Big Blue Tagine

IMG_2358Big Blue is the first result of my Tagine theme.

A holiday in Morrocco in 2007 introduced my wife and I to the wonderful lamb stews of this sub Saharan state. Dried fruit, especially apricots adds to the sweetness of the lamb and the contrasting bitter herb rosemary well known to Mediterranean cuisine.

The stew is eaten from the large pot in the centre of the family table, each diner dipping in with their fingers.

Traditionally tagines are of low fired earthenware in terracotta red clay with straight tapered sides to both pot and open topped lid. My take is to use stoneware clay, curved lines and varied glaze effects. The spouted lid remains for culinary reasons!

Commissioned Tagines

IMG_2538At a recent craft fair I was asked to repeat myself!

Having sold the large blue tagine elsewhere on this site a customer asked me if I could make her something similar. It reminded her of working in the local pottery factory years ago.

So I’m way out of style but who cares if it sells and I enjoy making it?

These are two versions I’m hoping she’ll like. At the moment they are “green” wares having been thrown, dried and now ready for the next “biscuit” firing. After that they’ll be glazed and she will have a choice to make, assuming both survive submission to the fire!

Tagines as useful pots

IMG_1517Tagines are Morrocan stew pots with conical spouted lids. After making the first trials it was obvious I needed a larger kiln to make them big enough for the average family. For me ceramics is fundamentally about useful wares. I do decorative pieces sometimes but Form is Function as the Bauhaus designers always said. So the new larger kiln arrived in August.

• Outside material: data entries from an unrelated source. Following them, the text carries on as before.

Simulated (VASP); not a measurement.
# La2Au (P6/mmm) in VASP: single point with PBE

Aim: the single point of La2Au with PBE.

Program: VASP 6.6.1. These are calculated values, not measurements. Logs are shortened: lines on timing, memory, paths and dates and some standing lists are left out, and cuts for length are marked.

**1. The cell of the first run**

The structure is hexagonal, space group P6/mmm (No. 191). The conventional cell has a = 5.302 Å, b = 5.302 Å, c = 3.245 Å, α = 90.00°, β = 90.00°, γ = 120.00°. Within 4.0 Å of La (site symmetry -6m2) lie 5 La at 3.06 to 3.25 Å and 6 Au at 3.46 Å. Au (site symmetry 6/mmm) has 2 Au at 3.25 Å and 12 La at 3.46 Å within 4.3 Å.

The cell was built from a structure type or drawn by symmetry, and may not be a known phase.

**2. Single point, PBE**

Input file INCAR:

I am always asked if my pots are oven dishwasher, and microwave safe. They are! It’s an indication that function plays an important part in the decision to buy.

I recently had a fireclay (bricks are made from it) vase returned because it didn’t hold water; and quite right too. it didn’t do what it was clearly designed to do. Hopefully a re-fire with a better glaze lining will do the trick.